After flirting with fame and fortune, Nashville's most decadent local rockers The Pink Spiders lost a major-label deal and two of the three founding members—so now what?

By Cody De Vos

Published on July 31, 2008

On Jon Decious' 22nd birthday, producer and pop icon Ric Ocasek took the Nashville bassist and his band, The Pink Spiders, out to dinner in New York with his wife, supermodel Paulina Porizkova. Earlier in the afternoon, during a pre-production session Ocasek sat in on, Decious wandered out into the hallway of the studio at Electric Lady—the famed New York recording studio built by Jimi Hendrix where the band would soon record its high-profile major-label debut—and ran into Mick Jagger and the rest of the Rolling Stones lounging on a couch.

It was already a day he'd never forget. But later that evening, when he attended a Weezer concert, he met not just the band's frontman and songwriter Rivers Cuomo, but also his childhood idol, Guns N' Roses bassist Duff McKagan, who was hanging out backstage. He was flabbergasted.

"I was just like, 'I can die right now,' " he says of the euphoric night. Fortunately, Decious lived to tell the story, although not from a New York or L.A. hot spot. He's in Nashville, a town he's returned to after leaving the band that elevated him to a stratosphere of pop most can hardly fathom.

Today, he sits at Fido coffee shop in Hillsboro Village. It's a far cry from the famed Rainbow Room in Los Angeles, a favorite haunt from his days of living high on a major-label advance. But Decious, youthful and shaggy-haired, with a tan line circling his eyes from his trademark sunglasses, appears relaxed and comfortable—like a mourner who has, at long last, reached the final stage of grief.

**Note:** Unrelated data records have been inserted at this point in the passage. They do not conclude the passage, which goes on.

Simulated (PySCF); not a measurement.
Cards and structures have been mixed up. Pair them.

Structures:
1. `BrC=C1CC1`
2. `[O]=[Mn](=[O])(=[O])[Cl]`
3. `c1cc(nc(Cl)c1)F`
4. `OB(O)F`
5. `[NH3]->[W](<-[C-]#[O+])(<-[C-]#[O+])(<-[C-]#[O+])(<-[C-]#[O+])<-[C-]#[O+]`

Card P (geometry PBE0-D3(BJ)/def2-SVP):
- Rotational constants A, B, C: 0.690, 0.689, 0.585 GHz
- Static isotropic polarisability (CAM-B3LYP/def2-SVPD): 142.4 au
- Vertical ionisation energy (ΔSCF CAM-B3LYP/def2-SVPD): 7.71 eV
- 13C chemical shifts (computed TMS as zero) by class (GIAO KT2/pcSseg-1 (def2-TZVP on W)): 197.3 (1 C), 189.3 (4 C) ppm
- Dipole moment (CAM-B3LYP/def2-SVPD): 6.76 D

Dixie Whiskey, the country-rock band he formed with his fellow former Pink Spider Bob Ferrari, is playing a show at The End in a couple of days. They'll set up their own gear and play to a crowd composed largely of friends. It may not be the throngs of thousands he and Ferrari grew accustomed to on the Warped Tour, but at least they're playing on their own terms. On that same night, the newly rearranged Pink Spiders will arrive at the Time Warner Cable Amphitheatre in Cleveland—where Matt Friction, the singer, guitarist and last remaining original member, will introduce his new drummer and bass player.

This is the story of how the biggest-hyped Nashville band this decade—the group local scenesters love to hate—went from Dumpster-diving to Hollywood high-rolling, only to fall apart with bewildering speed. It's a story that in many ways you've heard before. But because of the changing music industry—where the days of high-stakes gambling on new bands are pretty much history—you may never hear it quite the same way again.

There was always something a little un-Nashville about The Pink Spiders. When MTV viewers caught their first glimpse of the band in 2005, they seemed to have stepped out fully formed from some parallel universe—a universe where sex is currency, money does grow on trees, and the blinding-pink sky rains cocaine and whiskey.

It was, of course, as calculated as the color scheme the band adopted and the attitude they exuded. "We weren't artists," says drummer Bob Ferrari, whose thick glasses and trashy Southern drawl lend him an endearingly cartoonish quality. (His birth name, Robert William Fort V, would have made an almost equally audacious stage name.) "We wanted to be entertainers. Most bands are like Public Enemy. We wanted to be MC Hammer. We wanted to give you a show."

But before the band even imagined rolling with an outrageous Hammer-style entourage, they were just three friends who'd met in Nashville's all-ages club circuit. Friction ( Matt Bell) had already achieved some degree of local celebrity as frontman for Silent Friction, an emo-tinged group that played regularly at The Muse, the dingy coffee shop/rock club on Fourth Avenue where he also booked shows. He had spent some time filling in on guitar for Oliver's Army, the band Ferrari drummed for.

The two formed a fast friendship. In each other, they recognized the potential for an ambitious partnership. They both wanted to make a living playing music, and they both had some ideas about how to go about it. By then, Friction had also developed a reputation for self-motivation—Silent Friction played a show almost every week.

Friction brought the same piss-or-get-off-the-pot mentality to his new project. He and Ferrari left their own bands behind and tapped Decious to shoulder the bass. (A second guitarist, Jamie Mecham, was later ousted from the group.) All they needed was a name, a sound and an image.

They toyed with a handful of names that evoked the slick, provocative color Ferrari insisted upon. The Pink Tigers and The Pink Diablos were both early contenders. But when they found that "pink spider" was Japanese slang for "pussy"—eureka! "We were like, 'yeah,' " says Ferrari. "Gotta keep that name."